The Paris Agreement, arising from the UN Climate Change Conference (COP21), a legally binding international treaty, came into force on 4 November 2016. The Paris Agreement provides a durable framework to guide, over the coming years, global efforts of reaching carbon net zero.
Decarbonising fuel is a major part of the plan and there are already a few serious players in the Electric Vehicle (EV) and Hydrogen market. However, there is another option that is growing in recognition and credibility – Ammonia.
Ammonia as a carbon-free source of fuel is not a concept from a science-fiction novel. It is here today and leading the way is a US based company called Amogy. Amogy was launched in 2020 by four Massachusetts Institute of Technology (MIT) PhD alumni who shared a common vision of decarbonising the transportation sector, their contribution to helping the world reach Carbon Net Zero by 2050. The start-up has received a total of $208 million in funding from investment firms AP Ventures and DCVC, Amazon’s Climate Pledge Fund, the corporate venture arm of oil giant Saudi Arabia Aramco Energy Ventures, South Korean conglomerate SKI Innovations and Singapore’s state holding company Temasek and others.
Amogy has developed the technology to convert ammonia into a sustainable power source to decarbonise transportation. The company has developed a chemical reactor to take liquid ammonia stored in fuel tanks and “crack” the compound into hydrogen and nitrogen. The hydrogen flows through a fuel cell, which converts chemical energy into electricity to drive the motors.

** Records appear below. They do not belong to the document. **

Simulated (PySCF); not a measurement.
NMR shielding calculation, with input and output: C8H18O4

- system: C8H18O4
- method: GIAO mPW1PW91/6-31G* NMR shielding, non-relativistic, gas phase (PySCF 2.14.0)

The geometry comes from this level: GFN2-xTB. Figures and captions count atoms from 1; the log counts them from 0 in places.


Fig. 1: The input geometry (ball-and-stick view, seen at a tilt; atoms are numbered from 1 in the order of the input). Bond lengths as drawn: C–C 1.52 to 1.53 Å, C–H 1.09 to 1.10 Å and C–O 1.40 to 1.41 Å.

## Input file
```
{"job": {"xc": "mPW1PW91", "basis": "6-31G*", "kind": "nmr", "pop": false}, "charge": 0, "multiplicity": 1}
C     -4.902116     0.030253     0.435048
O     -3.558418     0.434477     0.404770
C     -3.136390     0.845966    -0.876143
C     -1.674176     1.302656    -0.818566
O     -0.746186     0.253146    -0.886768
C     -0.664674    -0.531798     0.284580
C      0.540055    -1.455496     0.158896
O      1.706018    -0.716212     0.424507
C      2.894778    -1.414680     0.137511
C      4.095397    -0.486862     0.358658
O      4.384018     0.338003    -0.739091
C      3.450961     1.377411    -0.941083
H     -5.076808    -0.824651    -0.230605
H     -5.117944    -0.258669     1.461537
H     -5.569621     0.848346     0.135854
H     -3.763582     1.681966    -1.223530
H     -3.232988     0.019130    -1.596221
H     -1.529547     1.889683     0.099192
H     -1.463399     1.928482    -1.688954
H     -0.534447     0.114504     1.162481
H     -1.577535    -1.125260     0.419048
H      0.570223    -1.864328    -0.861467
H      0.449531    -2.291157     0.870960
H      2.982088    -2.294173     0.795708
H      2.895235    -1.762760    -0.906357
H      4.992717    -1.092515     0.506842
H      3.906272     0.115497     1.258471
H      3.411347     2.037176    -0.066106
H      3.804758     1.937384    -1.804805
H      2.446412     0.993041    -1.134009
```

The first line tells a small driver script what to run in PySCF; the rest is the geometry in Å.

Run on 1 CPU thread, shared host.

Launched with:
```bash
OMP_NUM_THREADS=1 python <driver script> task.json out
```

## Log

SO WHY AMMONIA AND HOW DOES IT COMPARE WITH OTHER FORMS OF FUEL?
Ammonia is carbon-free at the point of use. Ammonia is powerful. It is energy dense. The volumetric energy density of liquid ammonia is nearly three times (3x) greater than that of compressed hydrogen. So, if we were to test two modes of transportation – one using ammonia and the other using hydrogen – over an equivalent distance, the vehicle powered by ammonia would need a tank three times less voluminous as the one powered by hydrogen.
Ammonia is easy to store. At an ambient temperature, ammonia can be stored as a liquid with only mild pressure. This reduces the cost, complexity and space requirements for storage compared with liquid hydrogen and liquefied natural gas (LNG).
Lastly, but not least, ammonia is already in our supply chain. In the agricultural sector, ammonia is ubiquitous, as a fertilizer. The production, transport and usage already have the technological maturity, infrastructure and familiarity of the public.
The technology behind Amogy’s innovation can be applied to various industries – shipping, trucking, material-handling equipment and distributed energy systems and more. It makes sense for Amogy to have their sights on commercial transportation, as it accounts for 9% of today’s global CO2 emissions. Shipping, alone, is responsible for 2% of global CO2 emissions.
To-date, the company has successfully powered a drone flight at a 5kW scale, a tractor using a 100kW powerpack and a semi-truck by scaling the powerpack to 300kW. This year, Amogy is planning to scale to 1MW in a boat demonstration. Beyond that, they plan to scale to 10+MW to power container ships on transoceanic voyages. With that rate of progress, it would be feasible to see ammonia as a mainstream, carbonfree source of fuel before 2050.